Yes, deficit/stimulus spending is needed at times to pull the economy out of a tailspin. However, we as a nation have lost the political will to implement the second half of the Keynesian formula. In Keynesian economic theory, cutting deficit spending and paying off the debt that was incurred is supposed to follow the stimulus/deficit spending. Instead, our politicians just keep spending at the same level, making interest-only payments on the ever-increasing debt burden. Given this reality, I would prefer that we take our lumps now for a few years rather than continue to rack up debt like there is no tomorrow. Iceland's example is a good place to start.

exboyfil

(17,862 posts)
2. Lets start by not spending on stupid things
Fri May 25, 2012, 12:59 AM
May 2012

like 4-5% of GDP on defense. Elimination of fraud in the entitlement programs would also be a start. Stop the pork barrel crap. Treat the people's money like your own. Use a scalpel and not a meat cleaver.

 

Jim Lane

(11,175 posts)
3. You're painting with too broad a brush.
Fri May 25, 2012, 02:27 AM
May 2012

The Clinton administration moved the budget into surplus and did begin paying off the accumulated debt, until Dim Son turned a record surplus into a record deficit.

More broadly, the debt burden -- total accumulated federal debt expressed as a percentage of GDP -- was declining fairly steadily from the end of World War until Reagan took over. If our last three Republican presidents had continued that decline, the debt would be gone by now. If they'd merely curbed their deficit spending to align with GDP, the debt would be several trillion dollars less. Your indictment of "our politicians" really applies only to Reagan, Bush, and Bush.

quaker bill

(8,223 posts)
6. It is not a problem with Keynes
Fri May 25, 2012, 07:31 AM
May 2012

It is a problem with the elected officials that refuse to implement it. It is not natural and inevitable for politicians as a class to fail to take the country's best interest into consideration, but it is consistent conservative Republican behavior since Reagan.

When Cons attempt to run the economy, they leave half the tools out of the box. Deficit spending and tax increases to pay off the debt are very important tools, one to heat the economy up, the other to cool it off if it gets too hot.

cthulu2016

(10,960 posts)
10. Please specify the bad effect of the debt
Fri May 25, 2012, 12:14 PM
May 2012

You would prefer we not rack up debt. Okay. But shouldn't you identify some real-world ill associated with that debt?

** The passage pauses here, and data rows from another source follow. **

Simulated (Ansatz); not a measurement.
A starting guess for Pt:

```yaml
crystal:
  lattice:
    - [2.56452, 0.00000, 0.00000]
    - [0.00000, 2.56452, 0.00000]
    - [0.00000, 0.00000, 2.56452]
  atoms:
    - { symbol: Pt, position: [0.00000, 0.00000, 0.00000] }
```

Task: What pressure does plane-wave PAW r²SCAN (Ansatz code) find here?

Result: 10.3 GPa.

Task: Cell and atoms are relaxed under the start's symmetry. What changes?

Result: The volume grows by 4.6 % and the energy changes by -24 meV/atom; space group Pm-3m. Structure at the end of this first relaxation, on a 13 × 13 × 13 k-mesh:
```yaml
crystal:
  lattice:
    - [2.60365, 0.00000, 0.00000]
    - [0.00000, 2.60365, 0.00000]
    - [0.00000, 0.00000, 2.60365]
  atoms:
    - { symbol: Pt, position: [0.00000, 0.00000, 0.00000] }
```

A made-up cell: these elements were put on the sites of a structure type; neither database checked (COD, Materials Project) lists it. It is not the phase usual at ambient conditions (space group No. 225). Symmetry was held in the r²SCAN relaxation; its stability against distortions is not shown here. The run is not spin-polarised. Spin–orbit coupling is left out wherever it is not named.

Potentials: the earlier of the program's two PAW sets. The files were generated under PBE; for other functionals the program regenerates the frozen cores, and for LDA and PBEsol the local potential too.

What is the benefit of taking our lumps?

Also, the political problem with Keynesian economics is one political party's problem.

The last time we had a boom economy Bill Clinton was President and the budget was in surplus -- exactly how it is supposed to work.

CTyankee

(63,889 posts)
4. I've been reading Krugman ever since he started writing for the NYT.
Fri May 25, 2012, 02:43 AM
May 2012

In my experience, he has been right about everything. Sometimes I would read his column and go away hoping he was wrong. But then, once again, he would turn out to be right on target.

I heart Paul Krugman but I also fear and tremble when he writes, because I know he knows what is up with the state of our economy, and more ominously, the state of mind of clueless Americans who can't think themselves out of the proverbial paper bag.

 

Amster Dan

(89 posts)
5. Jeremiads are Tough to Read
Fri May 25, 2012, 02:54 AM
May 2012

But if Krugman had been listened to years ago, we wouldn't be on this Titanic right now.

CTyankee

(63,889 posts)
8. Titanic is right. I would get a sinking feeling back then when I read his columns and I
Fri May 25, 2012, 08:47 AM
May 2012

still do. But at least now I know to trust his wisdom and plan accordingly (to the extent you ever CAN plan accordingly)!

JHB

(37,154 posts)
7. He's not always right...
Fri May 25, 2012, 07:52 AM
May 2012

...but it's usually a function of his underestimating how far conservatives and "fresh water economists" have gone 'round the bend, and the degree "centrist" Democrats have have bought into the same (bad) economic assumptions.

CTyankee

(63,889 posts)
9. What has he been wrong on, in your opinion?
Fri May 25, 2012, 08:47 AM
May 2012

I've never seen him peg things wrong...but maybe I missed something...

cthulu2016

(10,960 posts)
11. He is always right about the liquidity trap, but
Fri May 25, 2012, 12:19 PM
May 2012

has not always been right about everything throughout his career.

Krugman has his critics for some of his views on trade and regulation in the 1990s, but his understanding of the current lesser-depression, which stems from his work on the Japanese lost decade, has been peerless.

Also, people learn things. Bush II radicalized Krugman in an intellectually productive way.

I would say he has been more right about things since about 2004 than any other public figure.

CTyankee

(63,889 posts)
15. I didn't start reading him until he started writing his column for the NYT.
Fri May 25, 2012, 01:03 PM
May 2012

He taught here at Yale but I never heard about him as being a rising star, but mostly I only knew Law School and Yale Drama School folks.

Obama should pay more attention to Krugman, IMO. Maybe he will now that he has seen that the repukes want nothing more than his utter failure (and the failure of this country). Let's hope...

 

hifiguy

(33,688 posts)
12. Paul Krugman, Robert Reich, James Galbraith, Joseph Stiglitz
Fri May 25, 2012, 12:29 PM
May 2012

and Nouriel Roubini have all been vastly more right than wrong for the last 10-15 years. That is not an opinion, that is a fact.

 

hifiguy

(33,688 posts)
14. Him, too. I don't see his work as much since
Fri May 25, 2012, 12:49 PM
May 2012

I stopped trying to cut through the hordes of trolls over at HuffPo, so I forgot about him.